# How to prove that $\prod_{n=0}^\infty \frac{(4n+2)^2}{(4n+1)(4n+3)}=\sqrt{2}$

How to prove that $$\displaystyle\prod_{n=0}^\infty \frac{(4n+2)^2}{(4n+1)(4n+3)}=\sqrt{2}$$

#### Solutions Collecting From Web of "How to prove that $\prod_{n=0}^\infty \frac{(4n+2)^2}{(4n+1)(4n+3)}=\sqrt{2}$"

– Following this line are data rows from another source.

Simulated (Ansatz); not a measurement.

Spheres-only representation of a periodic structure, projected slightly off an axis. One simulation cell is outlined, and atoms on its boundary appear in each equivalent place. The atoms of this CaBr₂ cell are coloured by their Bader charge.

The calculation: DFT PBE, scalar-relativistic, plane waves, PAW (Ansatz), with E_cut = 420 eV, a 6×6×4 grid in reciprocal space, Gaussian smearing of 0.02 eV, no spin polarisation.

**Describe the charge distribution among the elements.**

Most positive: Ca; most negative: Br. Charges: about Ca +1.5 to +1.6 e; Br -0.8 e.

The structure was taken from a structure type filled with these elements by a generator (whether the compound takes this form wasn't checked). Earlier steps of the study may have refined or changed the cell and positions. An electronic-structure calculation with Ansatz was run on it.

Rewrite a partial product as

$$\prod_{n=0}^N \frac{(4 n+2)^3 (4 n+4)}{(4 n+1)(4 n+2)(4 n+3) (4 n+4)} = \frac{2^{3 N+3} (2 N+1)!!^3 4^{N+1} (N+1)!}{(4 N+4)!}$$

Use the fact that

$$(2 N+1)!! = \frac{(2 N+1)!}{2^N N!}$$

and

$$M! \approx M^M e^{-M} \sqrt{2 \pi M} \quad (M \to \infty)$$

The rest is careful bookkeeping, and making sure you use the fact that

$$\lim_{M \to \infty} \left ( 1+\frac1{M} \right )^M = e$$

the sought-after result follows.

From the Weierstrass product for the cosine function we have:
$$\cos z = \prod_{n\geq 0}\left(1-\frac{4z^2}{(2n+1)^2\pi^2}\right)$$
and by taking $z=\frac{\pi}{4}$ it follows that:
$$\prod_{n=0}^{+\infty}\left(1-\frac{1}{(4n+2)^2}\right)=\cos\frac{\pi}{4}=\frac{1}{\sqrt{2}}$$
whose LHS is just the reciprocal of our product.

Hint: Rewrite the infinite product expression in terms of the $\Gamma$ function, and then apply Euler’s famous reflection formula.